Amanda Knox makes final plea before Italian appeal decision (video)

'I did not kill, I did not rape, I did not steal. I was not there,' Amanda Knox told the Italian court set to rule later today on the appeal of her 26-year prison sentence for Meredith Kercher's murder.

Antonio Calanni/AP
Amanda Knox, center, is escorted as she arrives for an appeal hearing at the Perugia court, central Italy, Monday, Oct. 3. The 24-year-old Knox looked tense as she entered a packed courthouse. She is expected to address the court in a final plea of her innocence. A verdict is expected later Monday.

Amanda Knox gave the speech of her life today, tearfully appealing to an Italian court to quash the 26-year prison sentence she received after being found guilty of murdering her British flatmate.

In an emotional 10-minute address, the American told the six jurors and two judges who now hold her fate in their hands that she was innocent of the crime.

“I did not kill, I did not rape, I did not steal. I was not there,” she said, her words ringing out around the medieval, frescoed courtroom where her appeal has been heard over the last 11 months.

At their original trial in 2009, Ms. Knox and her former boyfriend, an Italian computer studies graduate named Raffaele Sollecito, were found guilty of sexually assaulting and murdering Meredith Kercher in her bedroom in Perugia, an historic hill town in Umbria, central Italy.
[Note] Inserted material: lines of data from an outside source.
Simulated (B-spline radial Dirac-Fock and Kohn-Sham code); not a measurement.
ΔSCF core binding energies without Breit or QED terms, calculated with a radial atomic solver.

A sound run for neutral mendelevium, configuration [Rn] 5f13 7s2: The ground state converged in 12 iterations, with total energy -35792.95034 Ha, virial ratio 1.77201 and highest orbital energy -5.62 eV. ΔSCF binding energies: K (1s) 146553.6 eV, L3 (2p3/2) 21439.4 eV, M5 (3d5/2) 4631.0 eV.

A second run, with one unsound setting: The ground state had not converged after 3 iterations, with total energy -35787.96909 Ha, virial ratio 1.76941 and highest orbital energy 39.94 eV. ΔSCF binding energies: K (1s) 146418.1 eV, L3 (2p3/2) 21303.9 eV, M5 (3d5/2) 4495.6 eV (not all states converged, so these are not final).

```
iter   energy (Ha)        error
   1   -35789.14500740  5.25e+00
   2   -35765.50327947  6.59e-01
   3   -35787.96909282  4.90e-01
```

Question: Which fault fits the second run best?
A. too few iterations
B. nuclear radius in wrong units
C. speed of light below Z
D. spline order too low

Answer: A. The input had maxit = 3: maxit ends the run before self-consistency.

They were also convicted of stealing two mobile phones belonging to the British student, as well as around 300 euros in cash.

They have both steadfastly protested their innocence and were allowed to address the court shortly before the jurors were led into chambers to begin their deliberations.

[ Video is no longer available. ]

Her voice shook and she choked back tears as she pleaded with the court to overturn her guilty verdict and allow her to be reunited with her friends and family in Seattle.

At times she struggled to compose herself, and the judge suggested that she might like to sit down.

But she persevered, standing up to tell the court that there was “friendship,” not hatred, between her and Ms. Kercher before the Briton was killed in early November 2007.

“I am paying with my life for a crime I didn’t commit. I want to go home. I want to go back to my life,” she said.

She speculated that had she been in the house she shared with Kercher on the night of the murder, instead of at her boyfriend’s apartment nearby, she too might have been killed.

“She had her bedroom next to mine, she was killed in our own apartment. If I had been there that night, I would be dead,” Knox said.

She spoke in the fluent Italian that she has learned in the four years that she has been incarcerated in Capanne prison, outside Perugia.

Kercher, who like Knox was at the beginning of a year of study in the walled hill town, had been murdered “in the most brutal, inexplicable way,” the American said.

In summing up last week, prosecutors described Knox as a “she-devil” and a “diabolical witch,” but she insisted: “I am not who they say I am.”

The mystery surrounding the murder, and the highly contradictory and complicated evidence, turned it into a true-life crime story for millions of armchair detectives around the world.

A media caravan is camped outside Perugia’s courthouse, with the satellite trucks of CNN, the BBC, and the other big networks crammed into a picturesque piazza bathed in fall sunshine.

Mr. Sollecito, who is appealing against his 25-year jail term, addressed the packed courtroom just before Knox.

His 17-minute speech was rambling and hesitant, but he insisted that he had “never hurt anyone in my life.” Unlike Knox, he did not mention Kercher by name at any time in his speech.

He showed the court a white rubber wristband inscribed with the words “Free Amanda and Raffaele” and said he had worn it for four years. He said he hoped that the moment was approaching when he could take it off.

He said he had never even met the third person accused of the murder and sexual assault, Rudy Guede. The Ivory Coast-born drifter, who grew up in Perugia, was sentenced to 30 years in jail but it was reduced to 16 years on appeal.

Kercher's mother, Arline, and her sister, Stephanie, flew into Perugia airport from the UK on Monday morning and were joined by one of two brothers, Lyle, at a hotel in the city.

They believe that Knox and Sollecito are guilty of the murder and have said they would be dismayed if the appeal court overturns the original verdicts.

“The Kercher family accepted the lower court's decision that they were guilty and so they are now interested in seeing that sentence confirmed,” Francesco Maresco, the Kerchers' lawyer, said outside the court.

The jury are not expected to hand down their jury before 8 p.m. Italian time.